"You ask and do not receive, because you ask with wrong motives, so that you may spend it on your pleasures." - James 4:3
Well, wow--this is certainly humbling. So often I find myself asking God for the things I want and wonder why it seems as if He hasn't heard me. I am so guilty of asking God for things simply because I want them--in this case, for Him to restore a broken relationship--not stopping to think about whether or not it's good for me, edifying to the Lord, or even what He wants for my life.
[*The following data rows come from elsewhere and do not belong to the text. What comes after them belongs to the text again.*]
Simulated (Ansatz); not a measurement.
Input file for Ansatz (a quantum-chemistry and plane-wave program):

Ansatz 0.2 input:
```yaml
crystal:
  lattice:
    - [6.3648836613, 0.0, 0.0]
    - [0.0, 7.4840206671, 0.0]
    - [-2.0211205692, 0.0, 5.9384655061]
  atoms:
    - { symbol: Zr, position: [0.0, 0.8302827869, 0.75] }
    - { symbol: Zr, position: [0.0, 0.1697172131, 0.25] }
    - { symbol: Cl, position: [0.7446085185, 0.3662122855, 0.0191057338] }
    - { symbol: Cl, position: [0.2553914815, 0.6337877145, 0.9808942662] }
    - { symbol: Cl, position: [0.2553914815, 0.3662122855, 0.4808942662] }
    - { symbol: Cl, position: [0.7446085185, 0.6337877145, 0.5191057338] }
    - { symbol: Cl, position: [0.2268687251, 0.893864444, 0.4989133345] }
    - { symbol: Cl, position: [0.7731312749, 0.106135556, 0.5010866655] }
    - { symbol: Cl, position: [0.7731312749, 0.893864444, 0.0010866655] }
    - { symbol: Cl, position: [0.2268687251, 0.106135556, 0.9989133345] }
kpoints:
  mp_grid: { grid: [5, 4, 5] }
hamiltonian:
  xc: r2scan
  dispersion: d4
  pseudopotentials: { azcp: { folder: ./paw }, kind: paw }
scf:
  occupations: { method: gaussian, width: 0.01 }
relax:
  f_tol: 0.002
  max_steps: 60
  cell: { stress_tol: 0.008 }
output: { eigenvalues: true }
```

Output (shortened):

So here I am, thinking I've learned a valuable life lesson when, in actuality, I halfheartedly realized something and failed to apply it to my life. I can honestly say that I want nothing more or less than what God wants for my life. The thing is, regardless of my motives, I get busy and my prayer life becomes sluggish, allowing room for my prayers to become more selfishly motivated.
Psalm 37:4 says, "Delight yourself in the Lord; and He will give you the desires of your heart." But where does that start? It seems fairly simple, but our own selfish desires never fail to get in the way and blur our vision.
"Submit therefore to God. Resist the devil and he will flee from you. Draw near to God and He will draw near to you. Cleanse your hands, you sinners; and purify your hearts, you double-minded. Be miserable and mourn and weep; let your laughter be turned into mourning and your joy to gloom. Humble yourselves in the presence of the Lord, and He will exalt you." - James 4:7-10
I wholeheartedly believe that delighting in the Lord must begin with completely ridding us of ourselves, and that is not a pleasant process. Resisting temptation isn't easy. Denying ourselves of the things the world has conditioned us to want can be excruciating. It involves laying down our pride and allowing ourselves to be completely broken. It's not easy, but it's so necessary. God can't line desires of my heart up with His if I keep getting in the way. I read a quote today that really resonates with me: "It is not within our power to create the wind or to change its direction, but we can raise our sails to catch it when it comes." I'm still trying too hard to stay in control and to get my way. But that's not my job. My job is to submit wholeheartedly to the Lord and let Him take the wheel. That involves a lot of trust on my part, which unfortunately still isn't one of my strong suits. But I know that sitting back and letting Jesus have His way in me is so much better than trying to navigate these waters on my own; because simply put, I can't.